Date: Wed, 29 Jan 2014 14:11:02 +0900
From: Minchan Kim <minchan@kernel.org>
To: Johannes Weiner <hannes@cmpxchg.org>
Cc: linux-mm@kvack.org, linux-kernel@vger.kernel.org,
        Andrew Morton <akpm@linux-foundation.org>,
        Mel Gorman <mgorman@suse.de>, Hugh Dickins <hughd@google.com>,
        Dave Hansen <dave.hansen@intel.com>, Rik van Riel <riel@redhat.com>,
        KOSAKI Motohiro <kosaki.motohiro@jp.fujitsu.com>,
        Michel Lespinasse <walken@google.com>,
        John Stultz <john.stultz@linaro.org>,
        Dhaval Giani <dhaval.giani@gmail.com>,
        "H. Peter Anvin" <hpa@zytor.com>,
        Android Kernel Team <kernel-team@android.com>,
        Robert Love <rlove@google.com>, Mel Gorman <mel@csn.ul.ie>,
        Dmitry Adamushko <dmitry.adamushko@gmail.com>,
        Dave Chinner <david@fromorbit.com>, Neil Brown <neilb@suse.de>,
        Andrea Righi <andrea@betterlinux.com>,
        Andrea Arcangeli <aarcange@redhat.com>,
        "Aneesh Kumar K.V" <aneesh.kumar@linux.vnet.ibm.com>,
        Mike Hommey <mh@glandium.org>, Taras Glek <tglek@mozilla.com>,
        Jan Kara <jack@suse.cz>, KOSAKI Motohiro <kosaki.motohiro@gmail.com>,
        Rob Clark <robdclark@gmail.com>, Jason Evans <je@fb.com>
Subject: Re: [PATCH v10 00/16] Volatile Ranges v10
Message-ID: <20140129051102.GA11786@bbox>
References: <1388646744-15608-1-git-send-email-minchan@kernel.org>
 <20140129000359.GZ6963@cmpxchg.org>
MIME-Version: 1.0
Content-Type: text/plain; charset=us-ascii
Content-Disposition: inline
In-Reply-To: <20140129000359.GZ6963@cmpxchg.org>
User-Agent: Mutt/1.5.21 (2010-09-15)
Sender: linux-kernel-owner@vger.kernel.org

Hi Hannes,

It's interesting timing, I posted this patch Yew Year's Day
and receives indepth design review Lunar New Year's Day. :)
It's almost 0-day review. :)

On Tue, Jan 28, 2014 at 07:03:59PM -0500, Johannes Weiner wrote:
> Hello Minchan,
> 
> On Thu, Jan 02, 2014 at 04:12:08PM +0900, Minchan Kim wrote:
> > Hey all,
> > 
> > Happy New Year!
> > 
> > I know it's bad timing to send this unfamiliar large patchset for
> > review but hope there are some guys with freshed-brain in new year
> > all over the world. :)
> > And most important thing is that before I dive into lots of testing,
> > I'd like to make an agreement on design issues and others
> > 
> > o Syscall interface
> 
> Why do we need another syscall for this?  Can't we extend madvise to

Yeb. I should have written the reason. Early versions in this patchset
had used madvise with VMA handling but it was terrible performance for
ebizzy workload by mmap_sem's downside lock due to merging/split VMA.
Even it was worse than old so I gave up the VMA approach.

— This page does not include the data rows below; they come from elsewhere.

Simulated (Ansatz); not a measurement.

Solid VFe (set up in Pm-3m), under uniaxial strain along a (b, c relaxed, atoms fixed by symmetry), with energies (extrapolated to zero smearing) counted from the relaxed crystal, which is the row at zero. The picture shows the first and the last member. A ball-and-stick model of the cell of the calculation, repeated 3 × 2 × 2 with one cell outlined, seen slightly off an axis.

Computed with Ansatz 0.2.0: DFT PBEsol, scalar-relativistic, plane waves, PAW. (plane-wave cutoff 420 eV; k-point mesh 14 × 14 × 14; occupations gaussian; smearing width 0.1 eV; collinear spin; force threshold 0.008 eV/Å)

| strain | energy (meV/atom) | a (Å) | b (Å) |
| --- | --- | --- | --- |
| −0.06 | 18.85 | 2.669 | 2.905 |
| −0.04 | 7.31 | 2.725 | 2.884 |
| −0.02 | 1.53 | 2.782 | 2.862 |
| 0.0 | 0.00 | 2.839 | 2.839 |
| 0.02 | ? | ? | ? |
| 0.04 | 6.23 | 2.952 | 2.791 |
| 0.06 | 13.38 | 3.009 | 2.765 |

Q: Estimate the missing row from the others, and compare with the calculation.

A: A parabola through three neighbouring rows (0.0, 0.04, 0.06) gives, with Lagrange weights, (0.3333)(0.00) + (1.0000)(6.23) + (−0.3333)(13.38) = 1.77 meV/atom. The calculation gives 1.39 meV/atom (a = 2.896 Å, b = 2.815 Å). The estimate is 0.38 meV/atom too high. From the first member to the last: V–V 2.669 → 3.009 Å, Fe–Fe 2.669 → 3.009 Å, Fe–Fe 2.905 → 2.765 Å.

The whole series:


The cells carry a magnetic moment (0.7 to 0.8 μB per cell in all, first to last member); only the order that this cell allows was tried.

You could see the difference.
https://lkml.org/lkml/2013/10/8/63

It might be not a good decision and someone might say that if mmap_sem
is really headache, please fix it at first but as you know well,
it's never simple problem.
I hope if better idea or final decision comes in(ex, let's hold
until someone fix mmap_sem scalability), I could follow that.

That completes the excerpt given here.